First of all, consider the family of scaled rectangular pulses shown in the left hand column of the figure below. Going from top to bottom, the length of the pulses increases. Each of the signals starts at \(n=0\) and is defined by the formula $$ x_L[n] = (1/L)(u[n] - u[n-L]) $$ where \(L\) is the length of the pulse. This signal is, in fact, the impulse response of an \(L\)-point running average filter. The signals are therefore named avg05 for the length-5 signal, avg09 for the length-9 signal, and so on.
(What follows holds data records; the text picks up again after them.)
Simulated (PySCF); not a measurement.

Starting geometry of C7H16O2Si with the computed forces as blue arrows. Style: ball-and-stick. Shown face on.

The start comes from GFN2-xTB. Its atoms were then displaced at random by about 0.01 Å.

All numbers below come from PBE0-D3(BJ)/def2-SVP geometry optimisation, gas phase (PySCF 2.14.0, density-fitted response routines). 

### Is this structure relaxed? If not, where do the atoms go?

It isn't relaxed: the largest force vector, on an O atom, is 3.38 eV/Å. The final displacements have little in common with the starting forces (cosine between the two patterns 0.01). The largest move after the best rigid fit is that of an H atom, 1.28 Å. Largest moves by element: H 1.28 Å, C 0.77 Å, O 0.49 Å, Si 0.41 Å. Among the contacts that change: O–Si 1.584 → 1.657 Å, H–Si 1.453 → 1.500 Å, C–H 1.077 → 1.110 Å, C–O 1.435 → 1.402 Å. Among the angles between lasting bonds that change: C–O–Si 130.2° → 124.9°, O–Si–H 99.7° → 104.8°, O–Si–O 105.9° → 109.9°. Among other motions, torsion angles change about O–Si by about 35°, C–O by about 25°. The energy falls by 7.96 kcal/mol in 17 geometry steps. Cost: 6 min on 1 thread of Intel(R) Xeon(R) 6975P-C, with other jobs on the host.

The DTFT is shown in the middle and right hand columns with the magnitude response in the middle and the phase response on the right. Going from top to bottom, the magnitude response exhibits at peak at \(\hat\omega=0\) which gets narrower as the time-domain signal gets longer. The magnitude response is zero in multiple locations, and there are more zeros as you look down the middle column. In fact, if you count the number of zeros for the length-5 signal (avg05), the result is four; for the length-9 signal, there are 8 zeros. Thus a general rule would be "the number of zeros equals the length of the rectangular pulse minus one." When the pulse length is even, the rule still holds as long as we count the zeros at \(\hat\omega=\pm \pi\) as one.

The shape of the frequency response magnitude is the absolute value of a Dirichlet form. Recall that the DTFT of the rectangular pulse is $$ X_L(e^{j\hat\omega}) = \frac{\sin(\frac{1}{2}L\hat\omega)}{\sin(\frac{1}{2}\hat\omega)}\ e^{-j\hat\omega(L-1)/2} $$ This DTFT formula shows that the phase of the DTFT changes versus frequency as \(-\hat\omega(L-1)/2\), i.e., the slope of the phase versus frequency is \(-(L-1)/2\). There is one caveat: when the Dirichlet term goes negative the phase jumps by \(\pm\pi\).

The third column shows the phase plots; going from top to bottom the slope of the linear segments of the phase becomes more and more negative. For the length-3 signal (avg03) we can measure the phase slope by noticing that the phase is zero at \(\hat\omega=0\) and is equal to \(-1\) at \(\hat\omega=1\). Equivalently, we observe that the linear segment passing through \((0,0)\) also passes through \((1,-1)\). Thus the slope is equal to \(-1\). For the case of the length-5 signal (avg05) the linear segment passing through \((0,0)\) also passes through \((1,-2)\), so the phase slope is equal to \(-2\).